US playwright Will Eno currently has two plays on in London - Oh, The Humanity and Other Good Intentions at Soho Theatre and Thom Pain (based on nothing) at the Print Room in Notting Hill.

How does it feel to have two of your plays being staged in London concurrently?

It’s really exciting and it’s a very happy thing to be back in London - I used to be here quite a bit, and I haven’t been for a number of years so it’s a very happy feeling.

Thom Pain
was your first breakthrough play, is that right?
I had a number of things on before that, but certainly that got the most attention. It was at the Edinburgh fringe in 2004 and then it moved to the Soho.

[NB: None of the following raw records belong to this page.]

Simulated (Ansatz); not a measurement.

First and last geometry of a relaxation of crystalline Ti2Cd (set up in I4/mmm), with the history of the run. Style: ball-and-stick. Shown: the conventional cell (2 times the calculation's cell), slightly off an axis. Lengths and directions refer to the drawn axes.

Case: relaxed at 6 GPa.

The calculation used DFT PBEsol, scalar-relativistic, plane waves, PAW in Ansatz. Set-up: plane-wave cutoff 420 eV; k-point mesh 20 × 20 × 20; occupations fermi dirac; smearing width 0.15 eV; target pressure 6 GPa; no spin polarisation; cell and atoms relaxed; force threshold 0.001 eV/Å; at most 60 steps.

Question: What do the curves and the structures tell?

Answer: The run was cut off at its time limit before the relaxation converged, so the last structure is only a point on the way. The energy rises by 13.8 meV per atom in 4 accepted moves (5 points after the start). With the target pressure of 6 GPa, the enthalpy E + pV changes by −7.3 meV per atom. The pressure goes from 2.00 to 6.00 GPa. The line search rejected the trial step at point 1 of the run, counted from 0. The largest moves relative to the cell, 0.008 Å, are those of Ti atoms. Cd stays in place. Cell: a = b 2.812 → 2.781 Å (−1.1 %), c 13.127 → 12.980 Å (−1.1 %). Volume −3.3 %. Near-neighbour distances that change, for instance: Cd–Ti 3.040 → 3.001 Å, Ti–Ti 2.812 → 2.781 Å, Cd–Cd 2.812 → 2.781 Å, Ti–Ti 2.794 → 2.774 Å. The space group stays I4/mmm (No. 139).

Could you give a quick overview of the play?
It’s a monologue about a guy who... It’s funny, I don’t have an pithy way of summarising, because I hope it’s an experience and to have an experience is a complicated thing and a full thing. But I hope that he asks some serious questions about the value of consciousness and life and living.

So it’s quite existentialist?

I guess it is... I know something about existentialism but then I also just know what it feels like for me to live and for the people around me. I have a little gang of people that I’m in and at some point of our lives, living was a problem and I guess that’s existentialism but I don’t have a great academic grasp of Sartre and so on. If it means ‘why am I alive?’, ‘why should I be alive?’, ‘are there good reasons why I shouldn’t be alive?’ etc. then sure, it’s existentialism.

You were described by
Charles Isherwood as ‘Samuel Beckett for the Jon Stewart generation’; how do you respond to that?
Beckett is someone who I think I must love. I don’t know him, never met him, and now he’s gone. There was a time when I would read Beckett and I was fascinated by all the formal innovations that he made; but more and more it just seemed to me about life and feeling and love and all those things. So I couldn’t be more pleased to be connected with Beckett in a phrase. I haven’t seen a ton of the Jon Stewart shows because I don’t have cable, but I have no trouble with that quote. It's been around for a while.

So Oh the Humanity is a series of short plays?

Yes, and I hope they’re related enough that it’s a coherent evening and different enough that it’s an evening that has many elements. I suppose in a way a lot of the same questions are in the air. There are a couple of monologues in the five short plays but they are both are set very clearly in a ‘realistic’ setting, such as a coach who’s delivering a press conference and a spokeswoman for an airline delivering a press conference. I hope there’s a different phrasing of the questions concerning somewhat similar problems as to what Thom Pain is reckoning with.

But coming at it from a slightly different angle?
I think so and I hope so. It’s funny, when those plays premiered in New York, Oh the Humanity I was a little bit worried that they would be taken as aggressively optimistic and cheerful, because I wasn’t shooting for that quality. But people found them a little bit less optimistic than I had thought they might. That said, I do mean them as I hope I mean everything - as some sort of encouragement for human beings.

I suppose the very fact we’re having this conversation shows that your conclusions on the question of existence were not entirely negative.
I’m all for living. You can quote me on that.

Do you write in other mediums?
I’ve written short stories, a couple of tries at a novel and I wrote a film once with a friend that got made in Brazil, so it was done in Portuguese; it was actually relief to know that the first thing that would happen with this thing is that every single word would be changed. I would like to write another film and have an idea that I think would have to be on film. I know I’m too old to be boyish about anything but I have this boyish fascination with theatre and the things a person might do in it.

What's your view on how the US election is shaping up?
I voted for Obama and will again and I hope he wins, and I think he will. I’ll be surprised by the 300 million Americans, or I guess it’s about 140 million that vote, if he doesn't. It feels good right now, because it feels exciting enough to be exciting but not so much that it’s anxiety-ridden. I’m looking forward to staying up on election night. I hope it’s not some kind of recount fiasco - it’d be good to see a nice clear victory.